It might be dangerous to pick only a few articles for further comment, as all these articles raise interesting issues, but I will still make a few comments about some of them.

The article by Llinares and Roig has a focus on students’ problem solving, with a particular focus on word problems. Connections are made with research on mathematical modelling (e.g. the research of Danish colleague and editor of NOMAD, Morten Blomhøj), and the article gives a nice overview of research concerning problem solving and mathematical modelling. The study that is reported in the article is a survey/test where students were faced with five questions/problems. Llinares and Roig discuss the problem-solving strategies that were used to solve the three word problems in this test.

The article by Githua and Nyabwa provides insight into mathematics teaching in Kenya, and the article builds heavily on Ausubel’s theory of advance organisers. The objectives of the reported study were to investigate whether or not there were statistical significant differences in mathematics achievement between students who had been taught using advance organisers or not, and they also wanted to investigate whether gender affected achievement when advance organisers were used.

Another interesting article was the one by Ismail and Awang, which provides more insight into factors that influenced the achievement of Malaysian students in the TIMSS 1999 student assessment.

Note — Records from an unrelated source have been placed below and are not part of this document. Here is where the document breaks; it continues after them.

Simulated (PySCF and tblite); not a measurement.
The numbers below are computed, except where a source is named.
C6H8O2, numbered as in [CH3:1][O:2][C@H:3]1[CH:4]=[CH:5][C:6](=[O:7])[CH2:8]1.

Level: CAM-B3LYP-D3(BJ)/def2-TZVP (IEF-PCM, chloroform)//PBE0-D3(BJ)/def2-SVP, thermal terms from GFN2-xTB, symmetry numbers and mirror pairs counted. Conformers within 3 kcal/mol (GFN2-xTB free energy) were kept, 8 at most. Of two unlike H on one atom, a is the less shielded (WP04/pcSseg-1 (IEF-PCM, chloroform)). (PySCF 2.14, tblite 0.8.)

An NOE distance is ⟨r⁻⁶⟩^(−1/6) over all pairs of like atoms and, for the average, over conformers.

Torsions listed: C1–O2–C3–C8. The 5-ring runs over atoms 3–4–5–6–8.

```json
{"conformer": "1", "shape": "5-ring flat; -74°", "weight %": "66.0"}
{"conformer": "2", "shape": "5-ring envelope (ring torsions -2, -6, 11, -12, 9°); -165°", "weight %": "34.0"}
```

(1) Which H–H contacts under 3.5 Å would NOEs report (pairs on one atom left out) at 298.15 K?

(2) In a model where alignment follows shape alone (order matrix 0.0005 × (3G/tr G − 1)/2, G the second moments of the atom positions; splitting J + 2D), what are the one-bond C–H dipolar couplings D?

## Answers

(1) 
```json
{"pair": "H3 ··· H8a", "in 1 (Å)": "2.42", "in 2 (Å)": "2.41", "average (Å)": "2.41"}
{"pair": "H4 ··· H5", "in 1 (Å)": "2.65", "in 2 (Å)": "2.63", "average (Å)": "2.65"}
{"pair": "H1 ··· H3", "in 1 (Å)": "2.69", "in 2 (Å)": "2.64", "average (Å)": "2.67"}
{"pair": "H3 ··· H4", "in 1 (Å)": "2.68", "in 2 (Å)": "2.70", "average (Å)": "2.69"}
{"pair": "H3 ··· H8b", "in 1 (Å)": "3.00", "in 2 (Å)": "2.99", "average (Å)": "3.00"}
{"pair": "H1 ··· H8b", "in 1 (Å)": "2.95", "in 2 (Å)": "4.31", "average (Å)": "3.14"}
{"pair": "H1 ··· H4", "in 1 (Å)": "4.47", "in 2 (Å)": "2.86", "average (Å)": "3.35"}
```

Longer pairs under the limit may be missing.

Three new articles have been published by International Journal of Mathematical Education in Science and Technology:

• A note on variance components model, by Anant M. Kshirsagar and R. Radhakrishnan
• An elementary proof of a converse mean-value theorem, by Ricardo Almeida
• Bionomic exploitation of a ratio-dependent predator-prey system, by Alakes Maiti, Bibek Patra and G.P. Samanta

The August issue of ZDM is available, and it has a special focus on “Didactical and Epistemological Perspectives on Mathematical Proof”. This issue contains 14 articles:

1. Introduction to the special issue on didactical and epistemological perspectives on mathematical proof, by Maria Alessandra Mariotti and Nicolas Balacheff
2. Proofs as bearers of mathematical knowledge, by Gila Hanna and Ed Barbeau
3. Proof as a practice of mathematical pursuit in a cultural, socio-political and intellectual context, Man-Keung Siu
4. Theorems that admit exceptions, including a remark on Toulmin, by Hans Niels Jahnke
5. Truth versus validity in mathematical proof, by Viviane Durand-Guerrier
6. Argumentation and algebraic proof, by Bettina Pedemonte
7. Indirect proof: what is specific to this way of proving?, by Samuele Antonini and Maria Alessandra Mariotti
8. Students’ encounter with proof: the condition of transparency, by Kirsti Hemmi
9. A method for revealing structures of argumentations in classroom proving processes, by Christine Knipping
10. Strategies to foster students’ competencies in constructing multi-steps geometric proofs: teaching experiments in Taiwan and Germany, by Aiso Heinze, Ying-Hao Cheng, Stefan Ufer, Fou-Lai Lin and Kristina Reiss
11. Reasoning and proof in geometry: effects of a learning environment based on heuristic worked-out examples, by Kristina Maria Reiss, Aiso Heinze, Alexander Renkl and Christian Groß
12. When, how, and why prove theorems? A methodology for studying the perspective of geometry teachers, by Patricio Herbst and Takeshi Miyakawa
13. DNR perspective on mathematics curriculum and instruction, Part I: focus on proving, by Guershon Harel
14. The role of the researcher’s epistemology in mathematics education: an essay on the case of proof, by Nicolas Balacheff

The September issue of Educational Studies in Mathematics is available. The issue contains five interesting articles:

• School mathematics and its everyday other? Revisiting Lave’s ‘Cognition in Practice’, by Christian Greiffenhagen and Wes Sharrock
• Beyond ‘blaming the victim’ and ‘standing in awe of noble savages’: a response to “Revisiting Lave’s ‘cognition in practice’”, by David W. Carraher
• The problem of the particular and its relation to the general in mathematics education, by Vicenç Font and Ángel Contreras
• Transitions among different symbolic generalizations by algebra beginners in a computer intensive environment, by Michal Tabach, Abraham Arcavi and Rina Hershkowitz
• Centenary birth anniversary of E. W. Beth (1908–1964), by Giorgio T. Bagni

Laura Jacobsen Spielman, Radford University, has written an article called Equity in mathematics education: unions and intersections of feminist and social justice literature. The article was published online in ZDM last week, and it takes up the discussion concerning gender equity. As a theoretical background, the author integrates theoretical perspectives from feminist and social justice literature. Here is the abstract of the article:

Traditional models of gender equity incorporating deficit frameworks and creating norms based on male experiences have been challenged by models emphasizing the social construction of gender and positing that women may come to know things in different ways from men. This paper draws on the latter form of feminist theory while treating gender equity in mathematics as intimately interconnected with equity issues by social class and ethnicity. I integrate feminist and social justice literature in mathematics education and argue that to secure a transformative, sustainable impact on equity, we must treat mathematics as an integral component of a larger system producing educated citizens. I argue the need for a mathematics education with tri-fold support for mathematical literacy, critical literacy, and community literacy. Respectively, emphases are on mathematics, social critique, and community relations and actions. Currently, the integration of these three literacies is extremely limited in mathematics.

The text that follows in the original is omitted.